Comment
The minor tragedy of not being there
Thursday 1 May 2014
A rainy day in London town and I was browsing through the latest edition of The Oldie (as you do when you’re past your threescoreandten).
I came across a lovely piece by John Sweeney headlined “Fortune’s Fool” in which he reminisced about stories reporters missed by being in the wrong place at the wrong time.
“Coping - or, in my case, not coping - with the minor tragedy of not being there,” he agonised, “is one of my very worst character failings.”
He recalled, for example, attending an editorial conference at The Observer when the allied invasion of Saddam’s Iraq was announced.
“If memory serves,” he went on, “Donald Trelford said: ‘This is a historic moment,’ at which Michael Ignatieff piped up: ‘We should all remember this occasion, and where we are.’ To which I replied, bleakly: ‘Battersea.’”
My forlorn answer to a similar announcement - the outbreak of the Yom Kippur War - would have been “The Hoop and Grapes”.
I was with The AP in 1973 and, as former News Editor of its Israel bureau, on its stand-by list to cover the next crisis in the Middle East. I had just missed the Six Day War in 1967, although I covered the immediate aftermath, and couldn’t wait for the next conflagration.

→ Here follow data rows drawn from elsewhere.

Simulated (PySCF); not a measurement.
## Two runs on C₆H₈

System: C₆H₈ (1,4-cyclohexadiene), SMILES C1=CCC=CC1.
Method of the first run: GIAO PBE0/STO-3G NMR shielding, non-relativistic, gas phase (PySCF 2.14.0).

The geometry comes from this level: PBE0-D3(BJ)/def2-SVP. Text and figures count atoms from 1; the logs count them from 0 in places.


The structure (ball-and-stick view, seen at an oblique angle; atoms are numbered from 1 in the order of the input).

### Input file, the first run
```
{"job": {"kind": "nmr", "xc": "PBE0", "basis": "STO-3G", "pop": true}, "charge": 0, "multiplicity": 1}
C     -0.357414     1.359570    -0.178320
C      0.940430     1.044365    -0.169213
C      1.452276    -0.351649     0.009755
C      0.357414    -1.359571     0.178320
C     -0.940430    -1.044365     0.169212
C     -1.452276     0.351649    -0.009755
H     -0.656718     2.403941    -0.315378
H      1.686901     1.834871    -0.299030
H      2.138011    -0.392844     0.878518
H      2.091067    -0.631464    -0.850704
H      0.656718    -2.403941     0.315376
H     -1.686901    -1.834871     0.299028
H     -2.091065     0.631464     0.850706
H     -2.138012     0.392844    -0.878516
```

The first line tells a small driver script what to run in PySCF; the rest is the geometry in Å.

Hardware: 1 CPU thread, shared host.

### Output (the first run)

In October 1973 I quit to join Reuters, envisaging greater opportunity. The war broke out a week after I handed in my notice and thereby removed myself from the list of first, or any, AP responders.
I will never forget standing at the bar of the Hoop, staring at the TV news, willing it all to be a false alarm as pictures streamed in of tanks on the Golan and my mates headed for Heathrow. My grin was well and truly chagged.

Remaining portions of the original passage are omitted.